Depending on your app this is not all.

If i send a golang binary to someone with a mac via signal or other mediums, apple simply displays a dialog that the app is damaged and can't be run.

You need to use chmod to manually remove the quarantine flag to run it.

That for me is something that should be fined ad infinitum, because it is clearly designed to disallow non technical people to run custom apps.

On the other hand, it used to be very common for malware on Windows to email itself to all your contacts using your real email client. It's probably reasonable for an OS to add a little friction to the process in the modern era, though it probably shouldn't lie and claim the binary is damaged when that's not the problem.

chmod to dequarantine doesn't sound like "a little friction" to me.

On your point about security, this kind of aggressivity from the platform owner tend to backfire.

The user was already convinced to open that mail, download that file, and try to run it. Pushing the process to the terminal just means your clueless users now run the provided incantations in the shell instead, and the attack vector now becomes huge (the initial program doesn't even need to be malware)

I agree having to go to the command line is too much friction. Just clicking `overdue-invoice.doc.pif` is too little. About right is somewhere between a prompt and setting the file executable in the GUI.

I wish it would run in a stricter sandboxed mode and prompt the user on the first network requests and file writes outside of it's directory.
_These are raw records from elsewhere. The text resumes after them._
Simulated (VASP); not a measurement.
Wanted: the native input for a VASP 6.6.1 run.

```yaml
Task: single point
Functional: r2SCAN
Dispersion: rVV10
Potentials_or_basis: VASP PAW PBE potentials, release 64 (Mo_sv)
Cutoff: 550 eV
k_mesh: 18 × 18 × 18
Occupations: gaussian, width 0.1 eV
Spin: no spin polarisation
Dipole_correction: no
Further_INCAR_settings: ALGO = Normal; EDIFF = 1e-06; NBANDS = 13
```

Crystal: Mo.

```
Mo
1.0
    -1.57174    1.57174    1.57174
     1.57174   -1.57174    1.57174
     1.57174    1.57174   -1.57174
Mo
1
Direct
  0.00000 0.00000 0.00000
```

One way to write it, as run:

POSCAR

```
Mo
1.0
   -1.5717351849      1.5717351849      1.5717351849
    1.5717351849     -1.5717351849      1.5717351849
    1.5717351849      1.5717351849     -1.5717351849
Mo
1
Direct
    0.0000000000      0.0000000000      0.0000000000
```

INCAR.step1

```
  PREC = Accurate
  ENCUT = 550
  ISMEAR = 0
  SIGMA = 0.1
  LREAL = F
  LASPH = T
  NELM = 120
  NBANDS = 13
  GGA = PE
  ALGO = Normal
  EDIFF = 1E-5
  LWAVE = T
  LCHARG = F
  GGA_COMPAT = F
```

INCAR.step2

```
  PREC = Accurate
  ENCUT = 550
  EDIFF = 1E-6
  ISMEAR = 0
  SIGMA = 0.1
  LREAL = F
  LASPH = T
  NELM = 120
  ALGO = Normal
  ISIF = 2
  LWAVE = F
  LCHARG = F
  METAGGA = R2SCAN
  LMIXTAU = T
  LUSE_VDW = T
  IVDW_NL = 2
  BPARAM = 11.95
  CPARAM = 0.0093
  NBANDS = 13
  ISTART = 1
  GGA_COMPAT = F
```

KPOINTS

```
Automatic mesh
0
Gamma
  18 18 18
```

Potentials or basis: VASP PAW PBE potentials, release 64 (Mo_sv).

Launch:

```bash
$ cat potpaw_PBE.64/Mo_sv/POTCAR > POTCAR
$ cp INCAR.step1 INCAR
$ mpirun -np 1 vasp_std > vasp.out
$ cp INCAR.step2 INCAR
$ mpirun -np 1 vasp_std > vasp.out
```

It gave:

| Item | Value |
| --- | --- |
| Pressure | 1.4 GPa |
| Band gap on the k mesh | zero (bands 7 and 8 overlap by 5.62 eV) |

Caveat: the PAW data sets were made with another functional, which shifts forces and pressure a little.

That wouldn't be perfect, but at least the user could be prompted for a concrete action instead of a vague "this script is scary" warning.

> If i send a golang binary to someone with a mac via signal or other mediums, apple simply displays a dialog that the app is damaged and can't be run.

Has this changed? I thought it failed to launch, but if you go to Privacy & Security in Settings it would give you the option to allow it to run?

Though yes, macOS doesn't prompt you to do that, you have to know where to find it.